2024-08-07 10:31:37
U.S. Defense Secretary Lloyd Austin on Friday canceled earlier plea deals with Khalid Sheikh Mohammed, the accused mastermind of the 9/11 attacks, and two of his accomplices who are being held at the Guantanamo Bay military prison in Cuba.
Reuters reports this.
Austin relieved Susan Escalier, who was in charge of the Pentagon’s military courts at Guantanamo, of her authority to negotiate plea bargains and assumed that responsibility himself.
“I am immediately terminating the three plea agreements,” Austin said.
Many Republican lawmakers, including House Speaker Mike Johnson and Senate Minority Leader Mitch McConnell, have sharply criticized the deals.
Khalid Sheikh Mohammed is one of Guantanamo’s most notorious prisoners. He is accused of conspiring to fly hijacked passenger planes into the World Trade Center in New York and the Pentagon. The September 11 attacks killed nearly 3,000 people and led to the U.S.’s two-decade war in Afghanistan.
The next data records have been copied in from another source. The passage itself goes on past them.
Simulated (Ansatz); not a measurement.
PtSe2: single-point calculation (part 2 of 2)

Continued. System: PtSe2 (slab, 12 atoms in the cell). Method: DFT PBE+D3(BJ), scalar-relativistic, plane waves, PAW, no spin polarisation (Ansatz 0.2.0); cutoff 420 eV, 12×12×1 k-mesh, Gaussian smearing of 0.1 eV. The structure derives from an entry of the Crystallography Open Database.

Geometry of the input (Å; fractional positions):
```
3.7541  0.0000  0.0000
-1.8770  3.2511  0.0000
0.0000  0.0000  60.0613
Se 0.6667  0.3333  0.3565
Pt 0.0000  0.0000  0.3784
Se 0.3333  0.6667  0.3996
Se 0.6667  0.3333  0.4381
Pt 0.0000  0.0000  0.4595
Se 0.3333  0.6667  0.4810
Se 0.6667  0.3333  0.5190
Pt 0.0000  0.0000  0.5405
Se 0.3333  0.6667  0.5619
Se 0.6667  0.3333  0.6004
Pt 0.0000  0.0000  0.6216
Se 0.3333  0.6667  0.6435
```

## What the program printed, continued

The Pentagon announced the plea agreements on Wednesday, but did not provide details. A U.S. official said the agreements likely included admissions of guilt in exchange for the death penalty being lifted. In addition to Mohammed, the other defendants who entered into plea agreements were Walid Mohammed Salih Mubarak Bin Attash and Mustafa Ahmed Adam al-Hawsawi.